Activity diagrams describe the functional flow behavior of an architectural system. You can use activity diagrams in early phases of system design to elaborate on end system goals. To create an activity diagram, see Create New Activity Diagram.

An activity diagram describes an activity in an architectural system. An activity describes system behavior that models the flow of tokens from inputs to outputs through a controlled sequence of actions. An activity diagram contains action nodes with pins connected by flow lines.

Use activity diagrams to conceptualize a system, visualize functional flow through actions or decisions, and understand how system components interact with one another.

This topic shows you how to inspect different parts of an activity diagram and how to author each of the nodes to describe a mobile robot following a randomly generated path. You will learn how to:

  • Begin token flow in your activity diagram. You will use an initial node and a control flow.
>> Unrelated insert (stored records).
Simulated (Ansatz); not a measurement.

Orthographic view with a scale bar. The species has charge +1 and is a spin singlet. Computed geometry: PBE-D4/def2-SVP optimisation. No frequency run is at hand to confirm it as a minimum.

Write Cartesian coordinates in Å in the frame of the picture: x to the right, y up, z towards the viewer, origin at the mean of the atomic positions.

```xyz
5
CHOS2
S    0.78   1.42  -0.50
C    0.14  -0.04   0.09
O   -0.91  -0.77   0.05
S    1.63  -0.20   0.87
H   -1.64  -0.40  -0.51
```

  • Represent actions in your activity diagram.

    • Create an action node with MATLAB® function behavior.

    • Create an action node with a nested activity.

    • Use MATLAB action nodes without MATLAB functions to initialize object tokens.

  • Use control nodes to manipulate token flows.

    • Use a fork node to replicate a control token in two control flows.

    • Use a decision node to route the input token to one of the output flows.

    • Create loops with control nodes.

    • Consume tokens and terminate your activity with a flow final node and an activity final node.

You can allocate activity diagram elements to elements of a System Composer™ architecture model using the Allocation Editor to more fully describe your functional architectural design. For more information, see Design Architectures and Activity Diagram for Mobile Robot.

For a roadmap of the activity diagram topics, see Describe System Behavior Using Activity Diagrams.

Open Activity Diagram for Mobile Robot Functional Flow

This example shows a functional flow diagram for modeling a mobile robot architecture that travels between a randomized starting point and destination.

Open the project.

openProject("scMobileRobotExample");

Open the activity diagram.

systemcomposer.openModel("RobotActivity");

RobotActivity activity diagram with action nodes, pins, and flow lines.

First, the robot software calculates the path distance. If the distance exceeds robot battery life to traverse the distance, the token flows to Error out and the activity terminates. Otherwise, the robot follows the path.

Token Flow in Activity Diagrams

Tokens are objects that flow in the activity diagram. A token can represent data such as structures and integers, or a token can simply pass on the control.

These are the types of tokens:

  • Object token — Represents an object, such as a piece of data

  • Control token — Represents a control or a triggering event that does not carry any data

To begin your activity, use an Initial Node to place a control token on the single outgoing flow.

The RobotActivity activity diagram with a control flow and initial node.

A flow in an activity diagram connects two nodes. A dashed line represents a control flow. A solid line represents an object flow.

These are the types of flows:

  • Object flow — Tokens in an object flow contains token data on which actions operate. You can use object flows to route input or output tokens to carry information or physical items between object nodes.

  • Control flow — Tokens in a control flow trigger the execution of actions. You can use control flows to model transfer of control from one Action Node to another.

Click the right side the initial node and drag to generate a control flow. Then, use marquee draw to select the action node that appears to instantiate it. The control flow transports the control token to the action node and begins execution.

Author Activity Diagram Action Nodes

In an activity diagram, you can generate tokens and read tokens using an Action Node.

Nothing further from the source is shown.